Some Parental Rights Folks Are Going To Have Big Regrets

Robert Pondiscio is fond of pointing out that teachers are not free agents, able to push whatever they wish in the classroom. It is one of the points on which he and I agree; as a teacher, you are hired by the taxpayers, via the school board, to do a job.

It is, like every single thing in education, a tricky balancing act. You are hired specifically to employ your professional expertise and judgment, and because teaching is such a human activity, it takes some regular reflection and self-attention to make sure that your personal stuff doesn't slop over into your professional stuff. 

But no--as a teacher, you are not hired by the community to conduct your own personal crusade. Which is not to say that your classroom practice will not be enhanced by an infusion of your personal passions and interests, while at the same time, students are not there to learn about you and supporting the causes that you support, which is not to say--well, look. It's complicated. For me, the defining line was somewhere right around "Are students' grades or treatment in the classroom being affected by how well they agree with what I believe?" 

I get the impulse to try to get your students to see Important True Things about life and this country. I believe that if you stick to what is true and you give your students space, they will rise and advance in the direction of true things. But in their time, not yours. And when you try to push and make it happen right now--I understand the impulse, but I can't defend it. 

For most of my career, I was paid what was good money for this area, collected from the local taxpayers for the purpose of helping students get better at reading, writing, speaking and listening, which I considered in the context of helping them figure out how to be their best selves while learning what it means to be fully human in the world. 

Teaching is a complicated job because on top of everything else, you answer to a hundred different constituencies. Local employers, your board, your administration, the parents, the students themselves, the taxpayers, the bureaucrats and politicians in various capitols who set various policies--you answer to all of the groups, and those groups are themselves filled with a wide variety of ideas and objectives (even if some Very Shouty Members of the group try to hide the diversity with loudness).

It is that large and complex web of constituents that makes public education such a complicated operation, but that web is also what gives public education its strength.

To understand that is to understand how many parental rights activists are being played. 

For folks who want to disrupt, defund and dismantle public education, that vast web of constituencies means that implementation of the Three Ds has to happen on many fronts, and so the message has all along been focused on pretending that most of those constituencies don't exist. 

Parental Rights groups have been great for this, promoting the fiction that public education exists just to serve parents. 

Take, for instance, the manufactured outrage over one Iowa school board members' comments. Some parents lifted some dudgeon up high because board member Rachel Wall posted this:

The purpose of a public ed is to not teach kids what the parents want. It is to teach them what society needs them to know. The client is not the parent, but the community.
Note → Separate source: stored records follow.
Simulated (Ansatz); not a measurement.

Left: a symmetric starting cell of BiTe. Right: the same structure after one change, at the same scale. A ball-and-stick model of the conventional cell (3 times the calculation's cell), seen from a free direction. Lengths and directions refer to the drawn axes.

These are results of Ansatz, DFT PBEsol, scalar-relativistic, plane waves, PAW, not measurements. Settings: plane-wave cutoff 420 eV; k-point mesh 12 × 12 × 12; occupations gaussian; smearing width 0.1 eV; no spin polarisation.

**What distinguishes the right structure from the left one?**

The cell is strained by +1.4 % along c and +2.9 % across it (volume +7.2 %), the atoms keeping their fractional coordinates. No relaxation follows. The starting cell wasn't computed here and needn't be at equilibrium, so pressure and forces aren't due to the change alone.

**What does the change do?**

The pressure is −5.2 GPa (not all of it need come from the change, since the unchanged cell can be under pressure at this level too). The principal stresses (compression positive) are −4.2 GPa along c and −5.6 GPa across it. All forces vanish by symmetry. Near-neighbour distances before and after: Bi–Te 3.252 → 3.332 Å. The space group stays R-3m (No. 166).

Wall is exactly correct. I might have edited it to say "not just the parent," but the community includes the parents, so she's covered there. But Moms For Liberty and other Very Shouty Folks, aided by Fox and other parts of the Very Shouty mediasphere, were all over this. Because education is By God a service provided to parents and parents alone. 

If your goal is to dismantle public education, this is great stuff because now, instead of dealing with entire communities, you're just dealing with parents (who, via choicey ideas you can split into singletons). With choice, you cut the whole rest of the community out of the conversation, and that will eventually come back to bite some folks in the butt.

Look. Nobody in education is on a little island. Not teachers, not parents, not students, not anybody. To try to cut them off from the rest of the community education ecosystem is to weaken every part of that system. "I am the Sole Ruler of my classroom," is a stance that ultimately weakens the teacher's role and effectiveness.

And "Parents are the only constituents of education" will do some serious damage down the road. When people try to say, "Everyone has a stake in educating young people" and are shouted down by, "No, only parents have a stake in education," those parents are backing into a buzzsaw.

Because the next logical response is going to be, from taxpayers, "Well, if I am not a stakeholder, then why the hell am I paying taxes?"

Where voucher policies really take root, we can predict the next step. Back after Brown v. Board, segregation academies were the next step, but the next step after that was for all those folks whose kids were either safely segregated in the academies and taxpayers whose didn't have children in school to get together and say, "Why are we still paying taxes for public schools?" We just saw it in Croydon, NH, where some Libertarians looked at a fully-functioning choice system and said, "Why are we paying so much for this."

Vouchers will be rebranded as entitlements. Policy folks will start saying, "This seems like a lot, and I know these folks could get a nice micro-school or software package for way less." Taxpayers will be encouraged to get Very Loud about, "Why are we paying all this money for a system that only benefits us." Heck, some folks will probably trot out all the research about how badly the vouchers work that voucher opponents have already collected. 

And parents who had been Very Loudly declaring, "The rest of you shut up! We're the only true stakeholders!" will suddenly discover that they have no allies, and what has always been true of voucher programs will become even more true--you only get as much "choice" as you can afford yourself (if some vendor is willing take on your child). If they're lucky, they will still have a public system limping along in their community. 

I understand the urge to want things your very own way (if I hadn't already, living with a pair of five year olds would clue me in). But we are all of us like horses on a merry-go-round--the same things that seem to hold us back are also the things that are propelling us forward. But it makes sense to pay attention to the bigger picture before listening to someone who says, "Would you like to just be cut loose from this spinny thing?"

I have lived through that special fear that comes from handing your child over to other people for the whole day. I get that it's real. But the folks exploiting it to simply blast away at the ties between schools and their communities are doing real damage, and I'm hoping that some folks figure it out before it's too late. 

1 comment:

  1. In the olden days, you would see polls in which people overwhelmingly approved of the local public schools. I wonder what the polls would look like now. The reforms of the last 20+ years have alienated a lot of us.